Tuesday, May 22, 2012

Preparing to Teach

I need a little help, especially if you are a Bible teacher or preacher, or for that matter, a learner. First, for those of you who don’t know, I teach a young adults Sunday School class at Northcrest Baptist Church. I’ve been doing it for about seven years. We began with six people, grew to about 50, split into two classes, and now have about 30-35 people. It’s a great class, and is a lot of fun. This week, we will finish up a year-long study of the book of John that has been incredibly challenging and satisfying. We’re about to begin a shorter, three month survey of some Old Testament history books. So I think this transition time is a good time for me to start thinking about some changes in my preparation and presentation style. I think I’ve fallen into a bit of a rut in my preparation, and I might not be using my time the best possible way I can, and I’m looking for some ways to improve that. So I’m just going to share with you my weekly preparation schedule and goals, and see if any of you have some hints that might help me improve.

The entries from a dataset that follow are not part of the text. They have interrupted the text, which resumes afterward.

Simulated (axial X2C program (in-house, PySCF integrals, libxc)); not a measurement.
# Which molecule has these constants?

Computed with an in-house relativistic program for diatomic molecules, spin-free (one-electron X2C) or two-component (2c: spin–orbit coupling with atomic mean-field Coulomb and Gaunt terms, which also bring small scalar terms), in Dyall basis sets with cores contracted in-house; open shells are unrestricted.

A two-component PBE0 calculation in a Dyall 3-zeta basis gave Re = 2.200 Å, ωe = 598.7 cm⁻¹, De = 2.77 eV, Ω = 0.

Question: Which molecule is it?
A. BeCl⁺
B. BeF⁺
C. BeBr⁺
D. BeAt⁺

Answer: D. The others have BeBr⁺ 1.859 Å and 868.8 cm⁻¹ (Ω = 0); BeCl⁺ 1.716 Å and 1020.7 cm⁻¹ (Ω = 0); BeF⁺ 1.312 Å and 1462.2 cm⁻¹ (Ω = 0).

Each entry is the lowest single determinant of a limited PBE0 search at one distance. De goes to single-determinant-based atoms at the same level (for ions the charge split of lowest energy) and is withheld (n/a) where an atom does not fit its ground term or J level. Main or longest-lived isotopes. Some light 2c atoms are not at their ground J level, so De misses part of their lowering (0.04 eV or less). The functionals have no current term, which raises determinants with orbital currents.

I usually work all week on my lesson for the coming week; a little bit every day. I start on Sunday, and wrap up that next Saturday. I put a lot of work into it, but I wonder if I could be better using that time by changing up some of my study and preparation habits.

I look over the passage I’ll be teaching for the coming week, and try to get a feel for it. I begin thinking that day about what the major themes of the passage are, and start brainstorming how I can present them.

I really begin studying. I have a couple of commentaries I use, an ESV and HCSB Study Bible, several other books of theology to consult as needed, and some online resources, as I really try to unravel what the passage is all about. I’m looking for the Biblical and  historical context, along with difficult to understand phrases, words and sentences. By this time, I hope I have a feel for the main thrust of the passage, and a general idea of what the application of the passage will be. On Monday morning, I try to write out a brief introduction.

I spend the next four days working on an outline. And I think this is where I often get bogged down. My outline used to be 3-4 pages long. Now it is 7-8 pages long. In many ways, the outline is just a way to help me think through the passage. I use it when I teach, but only to kind of help me keep my place, and to help me remember the 3-4 main themes I want to talk about. It also helps me to remember if there is something specific from an application standpoint I want to use, or if there is some specific phrasing I want to use at a particular point. During this time, I try to work through the particulars of the main themes. I try to develop those main themes into more specific ideas, and show how it all fits together coherently. I will regularly re-consult the my commentaries, books and online resources as I’m doing this. I usually about 45 minutes per day doing this. It’s amazing how pretty much every week this ends with an outline that is 7 pages, plus one paragraph long. It’s uncanny.

I spend just a few minutes reviewing my notes, remembering my main points, trying to clarify in my mind anything that doesn’t seem to make sense. I’ll usually go to sleep Saturday night thinking about what I’ll say Sunday morning.

Let me also say that I spend a good deal of time during the week thinking about what I’ll be teaching. Many of the ideas that I’ll sketch out in my mind during my morning study come to me as I’m thinking through them at some other point in the week. Here’s where I think my real weakness lies. I think I’ve become to attached to my outline. It feels sometimes like as long as I have my 7 pages plus 1 paragraph, then I’ve done what I need to do. I’m not sure that’s always the case.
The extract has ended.